Most of the surge in refugees was due to the 9,000 fleeing into Turkey, including more than 70 who were wounded, U.N. officials said. Jordan and Lebanon each absorbed another 1,000 refugees.
The civil war in Syria has killed more than 36,000 people since an uprising against President Bashar Assad’s regime began in March 2011.
He said the escalation — much more than the average 2,000 to 3,000 Syrians fleeing daily — brings the number of Syrian refugees registered with the agency to more than 408,000.
The new arrivals bring the number of refugees in Turkey to around 120,000.
Turkish media showed video of refugees climbing through the barbed-wire fence separating the two countries. U.N. refugee agency spokesman Adrian Edwards told The Associated Press that the refugees had crossed into the Turkish border province of Sanliurfa.
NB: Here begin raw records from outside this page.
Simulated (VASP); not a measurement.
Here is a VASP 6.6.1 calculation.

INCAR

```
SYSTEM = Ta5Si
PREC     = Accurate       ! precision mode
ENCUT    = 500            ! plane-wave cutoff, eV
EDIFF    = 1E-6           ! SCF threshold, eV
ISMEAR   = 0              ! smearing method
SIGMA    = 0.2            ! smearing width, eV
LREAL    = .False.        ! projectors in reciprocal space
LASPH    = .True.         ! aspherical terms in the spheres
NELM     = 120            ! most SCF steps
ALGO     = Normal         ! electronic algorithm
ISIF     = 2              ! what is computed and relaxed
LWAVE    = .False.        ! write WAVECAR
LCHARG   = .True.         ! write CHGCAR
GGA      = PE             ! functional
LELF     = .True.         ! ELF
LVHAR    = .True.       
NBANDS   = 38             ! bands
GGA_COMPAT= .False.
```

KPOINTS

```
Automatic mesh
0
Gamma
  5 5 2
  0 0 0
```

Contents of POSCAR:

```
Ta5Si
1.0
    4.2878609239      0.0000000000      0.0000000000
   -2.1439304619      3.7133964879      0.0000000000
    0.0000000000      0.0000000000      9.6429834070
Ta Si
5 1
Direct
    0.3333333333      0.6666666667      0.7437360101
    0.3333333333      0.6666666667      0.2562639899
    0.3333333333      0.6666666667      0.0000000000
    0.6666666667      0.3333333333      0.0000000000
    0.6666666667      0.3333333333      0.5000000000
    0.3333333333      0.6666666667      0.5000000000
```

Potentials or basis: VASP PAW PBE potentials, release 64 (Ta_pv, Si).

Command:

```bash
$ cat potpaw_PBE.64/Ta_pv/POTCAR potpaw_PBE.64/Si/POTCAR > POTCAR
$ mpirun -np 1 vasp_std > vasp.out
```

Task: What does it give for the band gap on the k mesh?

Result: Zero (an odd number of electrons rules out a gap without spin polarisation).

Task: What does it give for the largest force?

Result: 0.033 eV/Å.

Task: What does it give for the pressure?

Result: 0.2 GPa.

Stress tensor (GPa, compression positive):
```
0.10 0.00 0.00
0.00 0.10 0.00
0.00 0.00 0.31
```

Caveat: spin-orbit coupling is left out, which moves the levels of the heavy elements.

“These are people fleeing fighting between the (rebel) Free Syrian Army and the government of Syria, including more than 70 wounded and two who are reported to have died,” Edwards said.
A Turkish official said the Syrians were mostly escaping fighting in the town of Harem, in Syria’s northern Idlib province as well as violence in the Syria town of Ras al-Ayn in the northeastern province of al-Hasaka, where the rebels had wrested control from Assad’s forces. The official spoke on condition of anonymity in line with government rules that bar civil servants from speaking to journalists without authorization.
Radhouane Nouicer, the U.N.’s regional humanitarian coordinator for Syria, said the Middle East nation is seeing unrelenting increases in violence, suffering, displacement and losses “and civilian Syrians continue to pay the price.”
He said U.N. officials also worry that in recent weeks Kurds and Palestinians have become increasingly being drawn into the fighting.
Earlier, state-run Anadolu Agency said a group of Syrian soldiers, including two generals and 11 colonels, had fled to Turkey with their families and were taken to a camp that shelters military defectors, including dozens of other generals.
Anadolu Agency video footage showed Syrians jumping over and climbing through the barbed-wire fence that makes up part of the 911-kilometer (566-mile) border, to cross into the Turkish border town of Ceylanpinar.
The United Nations is warning that the number of people inside Syria needing humanitarian aid could rise sharply, from 2.5 million now to 4 million by early next year, if the civil war grinds on at its deadly pace.
John Ging, operations director for the U.N. humanitarian office, said the U.N. is also projecting that a failure to end the fighting will lead to an increase in the number of Syrians fleeing to neighboring countries, from almost 400,000 at present to around 700,000 in early 2013.
Ging spoke in an AP interview ahead of Friday’s Syria Humanitarian Forum in Geneva where between 350 and 400 representatives of governments, international organizations and aid groups heard reports on the sharply deteriorating humanitarian situation in Syria.
“People need to be aware of just how desperate the situation is inside Syria for the people there, how unbearable it is, and how they are suffering and falling into ever deeper despair and humanitarian need,” Ging said. “It’s just getting a lot worse very rapidly for the ordinary people.”
Ceylanpinar’s mayor, Ismail Aslan, told the AP by telephone that the Syrian rebels on Friday took control of a security building, a day after the rebels also took over the border crossing between Ceylanpinar and Ras al-Ayn. The regime forces shelled rebel positions on Friday morning but the fighting had subsided by early afternoon, he said.
Schools in Ceylanpinar were closed for a second day on Friday and residents were told not to leave homes.
Rumors that Syrian regime forces would launch air raids on Ras al-Ayn had precipitated the refugee influx, said another official in Ceylanpinar, who also spoke on condition of anonymity.
The refugees were being taken to nearby refugee camps or were staying with Turkish relatives, he said.